Test and experiments with the SCTP protocol (rfc4960).
SCTP is supported by the Linux kernel (lksctp), and there are user-space implementations for instance usrsctp.
All examples and tests in this ovl are using multihoming because
that's where the problems are. The dual-path
network-topology is often used;
Virtual IPs (VIP) and load-balancing with multihoming is a challenge. If simple load-balancing like ECMP that hashes on addresses (and ports) is used the primary and secondary path may be load-balanced to different targets.
SCTP load-balancing in the nfqueue-loadbalancer overcome the problem by hashing on ports only.
The nfqueue-loadbalancer
is used to build the sctpt
test program so it must be
downloaded but load-balancing is not used in this example.
Manual test;
./sctp.sh nfqlb_download
./sctp.sh test start > $log
# On vm-001
sctpt server --log 6 --addr 192.168.1.1,192.168.4.1
# On vm-221
sctpt client --log 6 --addr 192.168.1.1,192.168.4.1 --laddr 192.168.2.221,192.168.6.221
# (typed text will be echoed by the server)
# Type ^D to quit
The sctpt
test program is used to setup a multihomed sctp
"association" (trace).
The multihoming addresses are passed in the INIT
and INIT_ACK
messages.
You can trace with tcpdump
on any VM and try to disable the primary
path and watch the failover to the secondary path;
# On vm-201
iptables -A FORWARD -p sctp -j DROP
# (send something from the client)
iptables -D FORWARD 1
The nfqueue-loadbalancer can be used for sctp load balancing and UDP encapsulation can be used.

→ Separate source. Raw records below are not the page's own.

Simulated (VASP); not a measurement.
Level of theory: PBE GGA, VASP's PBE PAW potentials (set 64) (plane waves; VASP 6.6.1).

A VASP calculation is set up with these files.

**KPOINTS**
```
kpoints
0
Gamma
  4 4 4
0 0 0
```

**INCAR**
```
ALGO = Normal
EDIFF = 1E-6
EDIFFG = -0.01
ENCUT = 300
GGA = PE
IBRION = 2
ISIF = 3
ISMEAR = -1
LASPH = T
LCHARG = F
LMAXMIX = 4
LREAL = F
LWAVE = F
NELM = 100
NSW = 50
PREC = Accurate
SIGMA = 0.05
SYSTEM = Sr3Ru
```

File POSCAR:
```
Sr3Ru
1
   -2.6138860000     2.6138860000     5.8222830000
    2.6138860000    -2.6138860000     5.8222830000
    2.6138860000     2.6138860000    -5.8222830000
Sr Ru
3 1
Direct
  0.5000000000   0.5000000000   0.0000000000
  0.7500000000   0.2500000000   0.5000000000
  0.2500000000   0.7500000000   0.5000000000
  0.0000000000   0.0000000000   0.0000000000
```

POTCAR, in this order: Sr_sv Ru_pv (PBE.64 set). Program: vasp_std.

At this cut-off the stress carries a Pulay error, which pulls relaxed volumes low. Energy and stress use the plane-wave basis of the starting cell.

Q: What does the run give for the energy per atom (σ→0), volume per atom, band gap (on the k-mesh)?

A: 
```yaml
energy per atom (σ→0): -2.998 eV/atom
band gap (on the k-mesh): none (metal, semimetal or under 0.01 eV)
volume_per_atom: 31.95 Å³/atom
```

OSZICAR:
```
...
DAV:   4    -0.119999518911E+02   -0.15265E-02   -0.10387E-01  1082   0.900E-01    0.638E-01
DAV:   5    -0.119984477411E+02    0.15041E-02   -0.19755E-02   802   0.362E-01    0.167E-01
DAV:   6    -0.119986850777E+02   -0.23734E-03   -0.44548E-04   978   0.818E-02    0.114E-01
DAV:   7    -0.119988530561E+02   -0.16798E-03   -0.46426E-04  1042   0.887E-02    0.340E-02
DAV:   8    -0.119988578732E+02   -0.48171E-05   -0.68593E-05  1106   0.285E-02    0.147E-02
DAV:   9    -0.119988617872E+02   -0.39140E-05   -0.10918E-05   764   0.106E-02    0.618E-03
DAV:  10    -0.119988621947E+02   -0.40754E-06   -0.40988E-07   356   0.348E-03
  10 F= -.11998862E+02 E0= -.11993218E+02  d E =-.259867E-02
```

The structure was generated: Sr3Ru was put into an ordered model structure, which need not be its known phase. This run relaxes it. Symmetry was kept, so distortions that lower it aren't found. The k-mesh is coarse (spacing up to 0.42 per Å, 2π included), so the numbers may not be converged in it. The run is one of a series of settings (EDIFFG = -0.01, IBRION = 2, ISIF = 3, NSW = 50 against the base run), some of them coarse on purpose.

UDP encapsulation with load-balancing;
./sctp.sh nfqlb_download
xcluster_UDP_ENCAP=9899 xcluster_NETNS=yes ./sctp.sh test --no-stop nfqlb > $log
# On vm-221
sysctl -w net.sctp.encap_port=9899
sysctl -w net.sctp.udp_port=9899
sctpt client --log 6 --addr 10.0.0.1,1000::81 --laddr 192.168.2.221,1000::1:192.168.6.221
# On vm 201
iptables -A FORWARD -p udp --sport 9899 -j DROP
iptables -D FORWARD 1
The sctpt
test program uses Linux kernel SCTP and is written in C
.
The go
language does not support sctp in standard packages. There
are 3rd party implementations that uses
lksctp as well as in
user-space.
Build;
./sctp.sh nfqlb_download
make -C src
alias sctpt=/tmp/uablrek/sctpt/sctpt/sctpt
sctpt # (brief help printout)
Start server;
sctpt server -h # Help printout
sctpt server --log=7 --addr=127.0.0.1,127.0.0.2
Start client;
sctpt client -h # Help printout
sctpt client --log=7 --addr=127.0.0.1,127.0.0.2 --laddr=127.0.1.1,127.0.1.2
The local addresses on the client shall always be specified for
multihoming using the --laddr
option.
This mode is intended for testing failovers and mimics the
ctraffic program. The same
server as for sctpt client
is used.
Statistics are continuously written to shared memory and can be viewed in real time.
sctpt stats -h # Help printout
sctpt ctraffic -h # Help printout
sctpt stats --interval=50 init
sctpt ctraffic --addr=127.0.0.1,127.0.0.2 --laddr=127.0.1.1,127.0.1.2 --rate=10
sctpt stats show
watch /tmp/uablrek/sctpt/sctpt/sctpt stats show
To test with a "vanilla" K8s setup with only one traffic interface per
node the default xcluster
network is setup with an additional tester network;
K8s supports services with "protocol: SCTP". The normal K8s
load-balancing, kube-proxy
(both proxy-modes), uses NAT which
basically makes multihoming impossible, or at least
very complicated.
Make sure to build the sctp-test and upload to local registry first;
./sctp.sh mkimage
images lreg_upload registry.nordix.org/cloud-native/sctp-test:latest
Multihoming to a single-homed K8s POD (fails);
./sctp.sh test start_k8s > $log
# On vm-002 (incoming traffic arrives here) or on vm-201 (router)
tcpdump -ni eth1 sctp
# On vm-221
sctpt client --addr=10.0.0.72 --port=7002 --laddr=192.168.2.221,192.168.3.221
# Or;
sctpt client --addr=1000::72 --port=7002 --laddr=1000::1:192.168.2.221,1000::1:192.168.3.221
Assuming externalTrafficPolicy: Local
this happens;
-
INIT from the client arrives on eth1 with load-balancer-IP (VIP) 10.0.0.72. The INIT chunk contains the multihoming addresses of the client (192.168.2.221, 192.168.3.221).
-
The VIP address is translated to the podIP (e.g 11.0.2.2) by iptables or ipvs (configured by kube-proxy).
-
The server (in the POD) sends a INIT_ACK (without addresses) and the association is succesful.
-
The server tries to send HB to the client's multihoming addresses. But the source is NAT'ed to the node address.
-
The client responds with ABORT since the source is not valid.
-
The ABORT messages arrives to the node with the secondary address (192.168.3.221) as source but are not forwarded to the POD, proably because there is no connection in the Linux
conntrack
which is used for NAT.
What we would like to have is a load-balancer that selects the same target for both the primary and secondary path whereever the packets arrive;
The K8s kube-proxy
will not be extended to handle this but an option
may be to write a custom proxier
using kpng.